Material beliefs are more amenable to changing circumstances, cosmological beliefs are more persistent. As Lal continues:
There is considerable cross-cultural evidence that material beliefs are more malleable than cosmological ones. Material beliefs alter rapidly with changes in the material environment. There is greater hysteresis in cosmological beliefs on how, in Plato’s words, “one should live”. Moreover, the cross-cultural evidence shows that rather than the environment it is the language-group which influences these world-views.
Since language provide cognitive maps, it is not surprising that language group might matter. (So Islam’s insistence on Arabic as its sacred language probably aids its consistency, its recurring patterns.)

Sex and gender – how sex is to be conceived, what genders there are, how are they to be conceived – are classic concerns of cosmological aspects of culture, since they are so important to being human and human purposes. The most important single reason why conservative Christian perspectives have been losing grand moral arguments within Western civilisation has been the improvement in the status of women. Giving women control over their own fertility, the right to exit marriage and full economic and property rights has involved basic shifts in some fundamental presumptions.

These changes are intimately connected with expanding knowledge and growing technology that has not only downgraded any premium on upper body strength (an area of male advantage), it has also made mental abilities more salient (men have no advantage over women in average intelligence) while making pregnancy much safer (so reduced greatly the risk that investment in educating women will be lost in early death) and child-raising more readily compatible with higher income work: both factors being strengthened by greatly increased average life spans. Capitalism promotes the spread of technology by encouraging use of its benefits, including in its hiring patterns. As women have become more competitive, they have been hired more. As they have become more broadly economically useful, so legal restriction have been removed, each process helping the other along.

Longer life spans and fertility-control technology encourage separation of sex from reproduction, weakening the ability to define sex in terms of reproduction: the fundamental sex-and-gender premise of monotheism since, in monotheism, sex separates us from the divine apart from procreation. (Clearer in Judaism and Christianity than in Islam, since in Islam the principle of status is so much stronger and more pervasive.)

Changing conceptions of gender, sex (and sexual possibilities) have knock-on effects. It is a nice historical resonance that John Stuart Mill and Harriet Taylor’s The Subjection of Women was published in the same year the term ‘homosexual’ was coined. The more equal in status men and women are, the less one man providing another with sexual pleasure involves “betrayal” of male status.
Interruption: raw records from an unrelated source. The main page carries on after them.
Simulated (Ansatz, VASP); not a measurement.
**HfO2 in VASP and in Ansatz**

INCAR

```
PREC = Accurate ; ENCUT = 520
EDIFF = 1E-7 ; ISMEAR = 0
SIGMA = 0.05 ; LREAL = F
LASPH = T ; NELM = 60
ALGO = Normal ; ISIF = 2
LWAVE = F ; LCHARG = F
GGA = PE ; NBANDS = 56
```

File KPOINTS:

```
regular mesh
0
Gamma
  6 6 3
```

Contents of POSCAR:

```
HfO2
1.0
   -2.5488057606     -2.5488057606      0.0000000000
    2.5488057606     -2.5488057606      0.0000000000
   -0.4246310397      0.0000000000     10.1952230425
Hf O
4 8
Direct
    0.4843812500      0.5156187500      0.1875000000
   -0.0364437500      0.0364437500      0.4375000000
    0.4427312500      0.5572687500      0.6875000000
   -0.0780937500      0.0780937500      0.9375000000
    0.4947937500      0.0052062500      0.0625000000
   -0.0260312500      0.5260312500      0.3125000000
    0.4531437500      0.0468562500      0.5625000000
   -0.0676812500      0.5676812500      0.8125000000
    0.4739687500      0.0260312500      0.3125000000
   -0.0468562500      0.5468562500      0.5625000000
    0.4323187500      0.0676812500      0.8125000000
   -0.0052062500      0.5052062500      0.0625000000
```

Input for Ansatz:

Sex and gender also involve intense, roiling emotions. Which makes it ripe for exploitation in all sorts of ways.

Religion-as-excluding
An important role of religion is to give you people to despise, to separate the righteous from the unrighteous. A sense of one’s own virtue (or possible virtue) is so much easier if combined with a sense of other people’s viciousness.

Monotheism, with its conception of a single, authoritative, definitive view of truth, and reviling of false gods and their worship, generally finds it easy to generate people to despise. Combine this status claim (believers as profoundly morally superior to unbelievers) with sex as only being validated by its procreative role, and you have a rich field of intense emotion to exploit. (It also counts for monotheism’s fun allergy, since almost any form of worldly enjoyment can be characterised as separating or diverting us from the divine.)

Controlling women
If sex is only validated by procreation, obviously queers (anyone who does not fit in the binary male/female sex-for-procreation framing) are anathema. But it also makes it much easier to insist on the motherhood-box as normative for women – a religiously-sanctified sex-and-gender role only permitted to be exited for religious reasons. Any attempt to escape the motherhood-box easily becomes an immoral transgression involving a profound loss of status.

[Read the rest at Critical Thinking Applied.]

Tuesday, May 24, 2011

Great Crises of Capitalism (3)

This concludes my review of P. D. Jonson's (aka Henry Thornton) Great Crises of Capitalism. The first part is here, the second part is in my previous post.


Money offers
Jonson quotes the famous line of inflation as “too much money chasing too few goods” (p.203). I prefer to talk in terms of money offers (Py or M/k), since money that is not spent has no inflationary effect. Base money aggregates can surge in either deflationary or inflationary situations. In the former, it represents money being hoarded (a rise in k). In the latter, it is part of a much wider monetary expansion (and can even represent a fall in k). Money aggregates can be as misleading an indication of monetary conditions as interest rates. (Jonson notes problems with interest rates as indicators [p.244].)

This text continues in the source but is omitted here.